So-called “Galahgate”, potentially another cockfight between Indonesia and Australia, has been resolved with barely a screech.
In November an Indonesian military official reportedly received only a warning when caught trying to smuggle five galahs and two native parrots out of Australia on a decommissioned C-130 Hercules aircraft due to leave Richmond RAAF base in Sydney's west.
The Abbott government has confirmed, in answers to Senate questions from the Greens, that the would-be smuggler dodged potentially serious penalties, including as much as 10 years in jail.
Liberal senator Mathias Cormann said the official had no approved export permit from the Environment Department as required by the Environment Protection and Biodiversity Conservation Act.

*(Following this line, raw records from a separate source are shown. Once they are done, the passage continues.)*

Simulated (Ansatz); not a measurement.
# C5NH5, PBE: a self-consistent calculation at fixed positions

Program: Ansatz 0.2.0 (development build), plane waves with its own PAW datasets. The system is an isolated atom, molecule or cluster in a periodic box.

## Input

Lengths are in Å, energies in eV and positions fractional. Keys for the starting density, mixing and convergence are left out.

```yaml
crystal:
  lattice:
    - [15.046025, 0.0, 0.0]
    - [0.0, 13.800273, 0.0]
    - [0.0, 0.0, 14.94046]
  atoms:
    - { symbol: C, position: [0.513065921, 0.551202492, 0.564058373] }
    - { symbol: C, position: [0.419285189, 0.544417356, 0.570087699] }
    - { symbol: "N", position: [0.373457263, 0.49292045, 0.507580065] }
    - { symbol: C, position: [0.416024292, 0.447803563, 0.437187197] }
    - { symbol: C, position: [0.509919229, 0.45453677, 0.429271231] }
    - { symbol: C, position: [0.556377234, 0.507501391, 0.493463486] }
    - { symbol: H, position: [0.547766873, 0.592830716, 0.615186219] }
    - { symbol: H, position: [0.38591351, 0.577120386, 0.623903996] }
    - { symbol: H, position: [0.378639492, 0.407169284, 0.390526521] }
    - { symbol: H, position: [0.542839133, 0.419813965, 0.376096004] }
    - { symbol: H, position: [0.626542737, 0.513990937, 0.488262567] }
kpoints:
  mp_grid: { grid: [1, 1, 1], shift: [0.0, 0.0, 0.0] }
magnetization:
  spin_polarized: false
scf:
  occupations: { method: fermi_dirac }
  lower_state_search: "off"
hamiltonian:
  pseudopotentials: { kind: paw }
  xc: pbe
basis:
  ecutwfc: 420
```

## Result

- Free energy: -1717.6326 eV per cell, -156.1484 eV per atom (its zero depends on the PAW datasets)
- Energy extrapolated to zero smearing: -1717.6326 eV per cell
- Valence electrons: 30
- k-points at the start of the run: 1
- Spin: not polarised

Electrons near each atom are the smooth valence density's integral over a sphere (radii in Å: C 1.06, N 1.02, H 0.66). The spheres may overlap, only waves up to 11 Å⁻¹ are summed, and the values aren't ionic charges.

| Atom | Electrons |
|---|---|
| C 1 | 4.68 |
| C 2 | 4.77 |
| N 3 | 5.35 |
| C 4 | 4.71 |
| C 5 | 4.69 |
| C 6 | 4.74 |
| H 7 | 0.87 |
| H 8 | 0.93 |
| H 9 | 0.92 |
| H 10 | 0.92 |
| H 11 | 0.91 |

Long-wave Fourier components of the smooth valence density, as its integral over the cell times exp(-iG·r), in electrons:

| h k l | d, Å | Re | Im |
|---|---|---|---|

Senator Cormann confirmed the act provides no diplomatic immunity for those caught smuggling wildlife.
Even so, the Environment Department was not consulted about imposing fines, warnings or other charges, with Australia's Customs serving instead as the “investigating agency”, he said.
“There is no excuse for the Abbott government failing to consult the Environment Department when our national environment law has been breached," said Senator Larissa Waters, the Greens' environment spokeswoman.
“It's important that these rules are enforced fairly and consistently so that any potential future offenders are deterred, saving native animals from being smuggled in cruel, cramped conditions.”
Canberra's relations with Jakarta have been strained over issues including allegations of spying on Indonesian leaders and Australia's efforts to combat asylum seekers arriving by boat.
Australia's enforcement agencies have issued more than 17,000 seizure and caution notices under the Environment Protection and Biodiversity Conservation Act in the past five financial years, although the rate has dropped sharply.
During the 2012-13 fiscal year, 2097 such notices were issued, down from 5242 in 2008-09, Senator Cormann said, without detailing the reason for the drop.